College students go on drinking until they attain a certain level of drunkenness, after which they adjust the pace of their drinking by sipping as opposite to gulping in the beginning, a study has found.
Young people decide whether they’ve had enough to drink the same way the cruise control on a car “decides” whether to accelerate or hit the brakes, the researchers explained in the study that aims to analyse drinking behaviour the way engineers might analyse a mechanical system.
“The way the students made decisions about drinking actually resembled the single most common feedback controller that’s used in engineering,” said Kevin Passino, engineer at the Ohio State University.

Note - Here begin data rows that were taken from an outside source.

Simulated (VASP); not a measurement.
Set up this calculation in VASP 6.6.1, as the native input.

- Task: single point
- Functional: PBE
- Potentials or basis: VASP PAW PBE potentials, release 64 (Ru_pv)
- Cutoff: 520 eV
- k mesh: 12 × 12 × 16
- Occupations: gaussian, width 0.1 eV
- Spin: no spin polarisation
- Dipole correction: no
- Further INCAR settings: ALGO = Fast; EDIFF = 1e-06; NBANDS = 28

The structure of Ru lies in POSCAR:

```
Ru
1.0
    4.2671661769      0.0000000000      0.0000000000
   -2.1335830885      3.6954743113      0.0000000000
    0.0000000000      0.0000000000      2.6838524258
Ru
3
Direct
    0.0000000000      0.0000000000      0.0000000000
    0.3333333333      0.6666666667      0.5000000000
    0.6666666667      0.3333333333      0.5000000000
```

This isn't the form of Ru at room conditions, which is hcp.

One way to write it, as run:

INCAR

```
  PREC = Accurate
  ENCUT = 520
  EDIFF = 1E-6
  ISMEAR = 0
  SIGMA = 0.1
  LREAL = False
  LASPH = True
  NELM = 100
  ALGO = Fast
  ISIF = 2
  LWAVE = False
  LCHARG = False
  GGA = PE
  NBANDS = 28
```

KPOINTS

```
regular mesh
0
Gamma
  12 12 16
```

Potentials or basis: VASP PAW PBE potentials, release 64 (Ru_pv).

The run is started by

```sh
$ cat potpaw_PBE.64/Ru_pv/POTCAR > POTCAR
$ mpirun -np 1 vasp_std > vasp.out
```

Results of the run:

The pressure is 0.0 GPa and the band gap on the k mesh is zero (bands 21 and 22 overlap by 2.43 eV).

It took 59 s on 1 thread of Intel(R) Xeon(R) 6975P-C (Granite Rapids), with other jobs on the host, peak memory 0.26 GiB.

“It’s called a proportional-derivative controller, and it measures how far a system has moved from a particular set point and adjusts accordingly. It’s the same as cruise control on a car,” Passino added.
The study revealed that after attaining a level of drunkenness youngsters may also switch to a non-alcoholic beverage at different times throughout the night to maintain the initial level of drunkenness.
Analysing the high-risk drinking behaviour among college students via engineering methods might reveal relationships among complex factors that would otherwise remain hidden, said John Clapp, professor at Ohio State.
“We’re looking for the best points to intervene strategically, so that we can aid a person in their decision-making and potentially derail problematic behaviors,” Clapp said.
A team of social workers and engineers at the university used mathematical models to help explain the factors that drive alcohol consumption.
They performed portable alcohol breath tests, and over several studies, they accumulated data of blood alcohol content (BAC) a percentage measure of alcohol in the blood on nearly 1,500 students.
At the start of the evening, the researchers quizzed the students about how drunk they intended to get, and then they tested the students’ BAC several times over the following hours.
The data showed that students who reported wanting to feel “buzzed” adjusted their consumption to maintain a BAC around 0.05, while those who said they planned to get “very drunk” averaged around 0.1.
The results appear in the journal IEEE Transactions on Cybernetics.